I was kind of thinking of a heater something like this, although this is driven by wind. For hydro, it is a little more productive only because the river always flows by...
Low Tech Magazine
So my idea was, to make my hydro heater legal, I would pour a decent footing underground on my riverbank, and to it imbed a pipe into that footing. Inside this pipe I would weld a smaller one that would spin around inside it. To that pipe I would weld a simple engine hoist, but modified so its arm was a lot longer. It would also be jointed so that the hydrokinetic turbine would float, and float level, but when struck by floating debris like a log or something, it would swing out of the way to let the log pass without inflicting damage. Then by spring pressure, it would snap back to being directly in the current again. With this cantilevered design, I would not be building in the river, which would be even less intrusive than a camp owner putting a dock out into a lake. My turbine would just arch out from the riverbank, and float the turbine in the river.

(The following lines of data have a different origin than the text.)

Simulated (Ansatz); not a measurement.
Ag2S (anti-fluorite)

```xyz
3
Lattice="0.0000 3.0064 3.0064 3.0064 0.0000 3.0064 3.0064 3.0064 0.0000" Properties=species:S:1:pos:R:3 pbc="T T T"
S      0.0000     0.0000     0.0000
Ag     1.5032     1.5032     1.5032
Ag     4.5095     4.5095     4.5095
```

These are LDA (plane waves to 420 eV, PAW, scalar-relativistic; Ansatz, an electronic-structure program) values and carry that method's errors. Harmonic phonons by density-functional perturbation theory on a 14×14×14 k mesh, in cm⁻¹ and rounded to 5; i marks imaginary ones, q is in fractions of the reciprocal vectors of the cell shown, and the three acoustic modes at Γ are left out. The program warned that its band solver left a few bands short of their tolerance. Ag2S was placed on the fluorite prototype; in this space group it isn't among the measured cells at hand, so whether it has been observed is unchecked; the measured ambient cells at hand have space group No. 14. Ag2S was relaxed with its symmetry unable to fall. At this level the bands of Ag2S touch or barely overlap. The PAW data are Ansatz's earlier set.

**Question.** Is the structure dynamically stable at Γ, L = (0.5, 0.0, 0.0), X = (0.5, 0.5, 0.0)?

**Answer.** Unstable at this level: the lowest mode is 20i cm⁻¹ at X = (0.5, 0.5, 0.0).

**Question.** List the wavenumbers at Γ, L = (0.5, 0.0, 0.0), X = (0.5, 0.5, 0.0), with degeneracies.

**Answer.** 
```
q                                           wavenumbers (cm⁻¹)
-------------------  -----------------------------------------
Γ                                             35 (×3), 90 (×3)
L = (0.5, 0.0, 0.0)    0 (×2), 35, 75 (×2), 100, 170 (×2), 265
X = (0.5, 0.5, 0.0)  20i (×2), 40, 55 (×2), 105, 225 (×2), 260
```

The turbine itself would be just as I said earlier, an S-type rotor, coupled to a speed increaser. That would power a flexible shaft going into an underground, and well insulated box with a rotor and baffles fitted inside it. As the rotor/baffle combination stirred and heated the veggy based hydraulic oil, a circulator pump would then circulate water from the water heater in the house, through a coil in the underground well insulated tank, and then go back to the water heater.
Before I added the latter part, I would do a temperature check to see just how hot the rotor/baffles would get the veggy based hydraulic oil in the tank.
For starters I would just like to make the hydro-heater take care of my domestic hot water needs. I would think it would all depend on how big my hydrokinetic turbine was. The beauty of the whole thing is, it runs by the house 24/7/365 so heat would accumulate, but also be used in time to domestic hot water use.